In previous posts in this series, I’ve written about emotional sobriety, feeling overwhelmed, and finding a personal sanctuary. Now I’d like to talk more about the concrete things we can do to keep our emotional and spiritual balance during the difficult, terrifying, and outrage-evoking recent months.
For me the first step is always admitting that what I have been doing isn’t working. I can get absorbed in one dreadful news story after the other, and with each round I lose more perspective and calm. My adrenaline levels get progressively higher. Sometimes – often! – it seems as if nothing else is happening in my life except reacting to yet another threat to the people, organizations, and principle that are important to me. Old wounds re-open; the ghosts of family tragedies (like the pogroms my father survived as a boy) re-awaken. I fear for my Jewish family and my queer daughters and sister and my trans daughter-in-law, for my black, Muslim, and Hispanic friends. I despair for the future of the entire planet. In other words, I need help.
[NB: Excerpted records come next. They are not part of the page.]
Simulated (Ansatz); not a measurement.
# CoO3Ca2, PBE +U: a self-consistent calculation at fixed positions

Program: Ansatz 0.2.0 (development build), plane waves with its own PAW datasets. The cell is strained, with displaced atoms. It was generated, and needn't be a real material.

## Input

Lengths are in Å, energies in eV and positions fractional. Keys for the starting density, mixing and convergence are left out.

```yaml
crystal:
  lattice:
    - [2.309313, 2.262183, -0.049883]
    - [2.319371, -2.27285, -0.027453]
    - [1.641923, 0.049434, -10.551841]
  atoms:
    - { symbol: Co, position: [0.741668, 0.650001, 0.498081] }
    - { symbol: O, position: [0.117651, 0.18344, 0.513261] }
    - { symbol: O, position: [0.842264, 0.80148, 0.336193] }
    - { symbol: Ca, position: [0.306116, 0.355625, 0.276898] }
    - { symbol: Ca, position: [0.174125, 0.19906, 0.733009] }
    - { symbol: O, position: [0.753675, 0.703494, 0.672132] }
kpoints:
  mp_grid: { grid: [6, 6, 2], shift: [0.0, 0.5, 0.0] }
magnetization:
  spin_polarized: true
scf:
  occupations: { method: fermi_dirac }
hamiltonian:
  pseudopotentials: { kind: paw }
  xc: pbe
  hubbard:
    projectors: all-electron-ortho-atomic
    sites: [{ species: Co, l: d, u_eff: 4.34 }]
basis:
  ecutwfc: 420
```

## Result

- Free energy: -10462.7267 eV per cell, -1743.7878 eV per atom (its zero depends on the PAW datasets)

Sometimes all that’s necessary is for me to admit that matters have gotten out of hand. Then I can scale back on my news consumption enough to think clearly what actions I would like to take. And especially what would be enough for the moment so that I can leave the topic and focus on other aspects of my life – my family, my writing, my local community, the beautiful redwood forest that cloaks the hills outside my windows. Playing classical music on my mother’s piano. Knitting hats for charities in poor areas of the country and world. Cuddling with the cats.
Recently I have noticed how those times of relative sanity come to a screeching halt. There are always new reasons – excuse me, Reasons. Like a hurricane or three. I’ve seen references to “outrage fatigue” but I suspect what is happening is outrage overlap. There isn’t sufficient time in between to return to balance and stay there, catching our breath, before something new and dreadful reels us in.
A recent article on the American Friends Service Committee blog suggests ways to stay strong “when the news is exhausting.” The folks at AFSC know a thing or two about coming from a place of compassion and peace during difficult times. A Quaker-founded organization, they’ve been around since 1917. After WW I, they set up kitchens to feed hungry children in Germany and Austria. During the 1930s and through World War II, AFSC helped refugees escape from Nazi Germany, provided relief for children on both sides of the Spanish Civil War, and provided relief to refugees in Vichy France. (I had friends who worked in Austria after WW II through AFSC.) They received the Nobel Peace Prize in 1947. So I’m apt to listen to their suggestions:
- Cut back on news. Eliminate or restrict the number of times per day you check social media. This in itself isn’t new, and I’ve done these things successfully, but not the strategy of using printed news instead of internet. Print is slower and often more thoughtful, especially long-form journalism. Someone has had a chance to think what all this means before publishing it. Plus, the delay means an extra buffer between events and reaction. I think of it as an ongoing exercise in faith that if I need to know about what’s going on in the world, I’ll find out.
- Focus on the issues that matter most to you. I notice I do this, too, although the reminder is always welcome. I can’t sustain being outraged about every single horrible thing. I do better when I prioritize, picking the top few issues and following them more closely. And it’s not essential that my friends and I have the same top issues. For example, our neighbor is Native American, and the crisis at Standing Rock was very important to him; he knew people who were directly involved. I acted as an ally, while he was less concerned with queer and trans rights, one of my primary issues.
- Read something else! I love this suggestion. I would add, Listen to something besides news and talk shows when you’re driving. During the election, I loaded all 6 CDs of the Howard Shore music for Peter Jackson’s The Hobbit movies into the player in my car and listened to them over and over. Although there are dramatic passages, the flowing, narrative quality of the music transported me to, well, Middle Earth. I was a much nicer driver as a result. My current refuge is audio books of Jane Austen novels. I highly recommend a mini-vacation at Pemberley or Mansfield Park. When I return, I am a saner person, too.
What strategies help you get through these days? Books, music, refreshments of the spirit?